In the second of our series on access initiatives, Harriet Swain looks at how quality is assured
REGISTERED access courses have had their own recognition scheme since 1989.
Then it was run jointly by the now defunct Council for National Academic Awards and Committee of Vice Chancellors and Principals.
In 1992, responsibility transferred to the Higher Education Quality Council, which handed it on to its replacement, the Quality Assurance Agency, last year.
Under the revamped scheme, ultimate responsibility rests with a QAA committee called the Access Recognition and Licensing Committee, with representatives from the QAA board, further and higher education and access groups.

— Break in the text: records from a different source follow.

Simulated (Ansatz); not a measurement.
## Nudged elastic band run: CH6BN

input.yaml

This takes advice from the Access Recognition Advisory Committee, which includes representatives from across higher education, including the Association of Colleges, Universities and Colleges Admissions Service and the Higher Education Statistics Agency.
The licensing committee licenses and regularly reviews authorised validating agencies, which assess programme details sent in by universities and colleges that run access courses.
These agencies also appoint examiners or moderators for the courses, receive recommendations from examiners about making awards and finally award the "kitemarked" access certificates to students.
Two years ago, the HEQC suggested dropping its role as the validator of access courses because it was expensive and because courses run in further education colleges could be inspected by the Further Education Funding Council, while others were covered by academic audit and teaching quality assessment.
But responses to a consultation paper showed such strong objections to this plan that it had to be dropped. A spokesman for the QAA said the issue now belonged to the past.